Autoencoder Improvements

The first avenue for improving the performance of the Pokemon autoencoder was by normalizing the input stats. Initially I had just divided them all by 200, to force them into the range \([0, 1]\). This was arbitrary, and often neural networks function better if their inputs are normally distributed. So, I fit both models a number of times to see how they compared:

Comparison of original method vs normalized stats

The losses are very different, which is to be expected since the scaling of the stats are not the same. What really matters is how well the stats and types are reconstructed:

Method Primary Type Accuracy Secondary Type Accuracy Both Types Accuracy Stat MSE
Original 69.4% 62.9% 39.4% 597
Normalized Stats 39.7% 49.1% 22.5% 544

The results here are mixed. The new normalization lowers the MSE on the reconstructed stats, but hinders the prediction of the types. This is due to the larger range of values for the stats in the normalized model; originally they were all in the range \([0, 1]\), but now they can take on larger values, many of them even being above 2.5. This increases their weighting in the loss function and the optimizer will then focus more on the stats than the types. Ultimately there isn’t enough of a difference in the MSE to definitively conclude that this normalization is useful, so I will use the original scaling.

The next optimization for the network is batch normalization. This is an extremely useful technique in deep learning, and since our network is more than a couple of layers deep it should give a noticeable improvement. Here, since the scale of the inputs is identical the losses can be meaningfully compared:

Loss with and without batch normalization

The effect of batch normalization here is clear. The loss decreases faster initially, and approaches a lower value as training continues. However, it appears to be inconsistent in its training with the loss fluctiating significantly. Lowering the training rate helps this, while minimally affecting the lowest loss achieved:

Loss with and without batch normalization

In fact, the model with the lower learning rate lowers its loss faster, achieving a loss of 0.02 before the 100th epoch, while the model with the higher learning rate takes almost 150 epochs. But again, the most important judge of performance is the median type prediction accuracy and stat MSE:

Method Primary Type Accuracy Secondary Type Accuracy Both Types Accuracy Stat MSE
Original 68.3% 61.35 41.7% 655
Batch Normalization 85.0% 58.0% 50.7% 829
Batch Normalization (halved learning rate) 87.7% 59.5% 52.9% 753

The model with the lower learning rate did perform better, though the improvement is narrow enough that it may just be noise. Overall this is a similar situation to earlier where one area was improved and the other suffered. This is not a loss for batch normalization though, it objectively was able to achieve a lower loss than the orignal model; this is just an indication of a bias in the loss function that gives more value to increasing type accuracy than stat accuracy.

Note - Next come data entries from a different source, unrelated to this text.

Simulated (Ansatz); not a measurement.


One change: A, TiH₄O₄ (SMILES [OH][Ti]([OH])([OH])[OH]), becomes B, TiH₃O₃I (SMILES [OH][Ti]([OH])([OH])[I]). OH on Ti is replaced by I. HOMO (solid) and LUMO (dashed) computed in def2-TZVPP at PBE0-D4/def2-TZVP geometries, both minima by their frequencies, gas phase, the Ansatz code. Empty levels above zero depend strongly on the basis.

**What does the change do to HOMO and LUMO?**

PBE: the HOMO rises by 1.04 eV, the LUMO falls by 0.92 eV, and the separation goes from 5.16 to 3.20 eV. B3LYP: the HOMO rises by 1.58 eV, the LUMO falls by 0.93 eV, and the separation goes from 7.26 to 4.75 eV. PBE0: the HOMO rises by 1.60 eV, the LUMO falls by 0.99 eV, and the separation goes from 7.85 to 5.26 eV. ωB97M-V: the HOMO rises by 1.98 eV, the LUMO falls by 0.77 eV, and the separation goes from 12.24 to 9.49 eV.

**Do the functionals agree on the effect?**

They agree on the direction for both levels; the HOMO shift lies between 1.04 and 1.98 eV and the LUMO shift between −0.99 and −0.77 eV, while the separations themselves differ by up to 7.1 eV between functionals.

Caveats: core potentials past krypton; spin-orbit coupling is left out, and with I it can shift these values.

So how deep can we go with batch normalization? I doubled the network depth (without really optimizing the new sizes or the other hyperparameters) to see how networks with and without batch normalization fared:

Loss with and without batch normalization, for a deeper network

While the overall loss has increased due to the unoptimized network architecture, the difference between the losses has also increased. This illustrates how batch normalization benefits deeper networks; less hyperparameter tuning is would be required to match or beat the loss of the shallower network. Since this is ultimately a learning exercise I won’t do that for this network, but it will become important for the next aspect of this project when I create a network that will actually assist with competitive Pokemon battling.